Introducing Probability into Chip Design

prostoalex writes "The August issue of Intel Developer Update has an interview with Shekhar Borkar, Intel Fellow and Director of Circuit Research at Intel Corp. talking about the future of microprocessor design and what goes on inside Intel Labs. Borkar tells why we need even faster processors and how probability will make its way into future chip designs - "It's like the shift from Newtonian mechanics to quantum mechanics. We will shift from the deterministic designs of today to probabilistic and statistical designs of the future.""

Re:Is this new?

[mgessner]

I can't speak for all branch prediction models, but in the PowerPC, the answer is yes, but it's static.

In the PowerPC, unless a hint is given by the programmer/compiler, forward branches (positive offset) are predicted as NOT taken, and backward branches are predicted as BEING taken.
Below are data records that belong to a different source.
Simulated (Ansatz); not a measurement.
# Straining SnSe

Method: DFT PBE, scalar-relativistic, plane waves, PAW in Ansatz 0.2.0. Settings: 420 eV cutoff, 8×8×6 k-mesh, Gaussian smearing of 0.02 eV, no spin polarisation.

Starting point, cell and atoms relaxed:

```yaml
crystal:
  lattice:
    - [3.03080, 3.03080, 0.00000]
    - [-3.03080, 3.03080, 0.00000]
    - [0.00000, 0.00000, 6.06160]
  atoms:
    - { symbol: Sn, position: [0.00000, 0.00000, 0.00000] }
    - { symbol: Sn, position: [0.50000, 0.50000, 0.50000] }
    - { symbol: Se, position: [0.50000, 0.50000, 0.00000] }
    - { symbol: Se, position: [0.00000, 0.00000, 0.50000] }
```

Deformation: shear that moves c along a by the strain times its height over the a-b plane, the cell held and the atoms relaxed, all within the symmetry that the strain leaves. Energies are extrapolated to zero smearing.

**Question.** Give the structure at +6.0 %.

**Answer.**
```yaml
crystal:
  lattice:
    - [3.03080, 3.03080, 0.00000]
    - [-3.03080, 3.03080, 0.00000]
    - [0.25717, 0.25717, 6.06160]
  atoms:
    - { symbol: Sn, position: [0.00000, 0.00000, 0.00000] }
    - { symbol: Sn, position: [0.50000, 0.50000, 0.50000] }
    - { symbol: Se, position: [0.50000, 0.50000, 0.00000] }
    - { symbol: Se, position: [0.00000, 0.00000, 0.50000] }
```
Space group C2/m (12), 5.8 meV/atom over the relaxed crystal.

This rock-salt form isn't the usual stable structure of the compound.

This is simply because lots of branching (aside from function calls) takes place in for, while and do-while loops (or for, while, and repeat-until for you Pascal geeks :)

it is an old story

[wannasleep]

In the interview, a lot of things have been left out. The topic is first and foremost old. It goes back to the 80s. Statistical variations have always been taken into account by using worst cases. Problem is that the worst case approach sucks in the latest technologies, so more sophisticated methods have to be used. There has been a lot of research in the last 10 years (Check american, german, and italian universities, just to name few).
Also, the problem is old, meaning that analog designers had to deal with these problems since the early stages (example: the offset in the operational amplifiers is caused by transistor performance mismatch). Now, digital designs are affected too. First on the clocking network and now all the rest. Furthermore, it is widely known (in the community) that interconnect variations are of the same order of magnitude of the device (i.e. transistor)performance variations, and on the top of that dynamic effects (like cross talk) may severely affect the performance.
I don't agree with him on the fact that all the variations are gaussian, there is plenty of literature that states the contrary, and major chip makers know it very well.
Last but not least, there are already tools that deal with statistical variations, although none of them can handle a microprocessor, as they are mostly circtuit simulation-based. All in all, the good news is that awareness is spreading thru the designers.

Re:it is an old story

[fupeg]

I think there is a slight misunderstanding here. The "variance" of analogy systems is really just manufacturing fault tolerance. The manufacturing process is imperfect and so there is a standard error associated with each quality of a given component. This is a little different than the kind of variance that is related to quantum mechanics.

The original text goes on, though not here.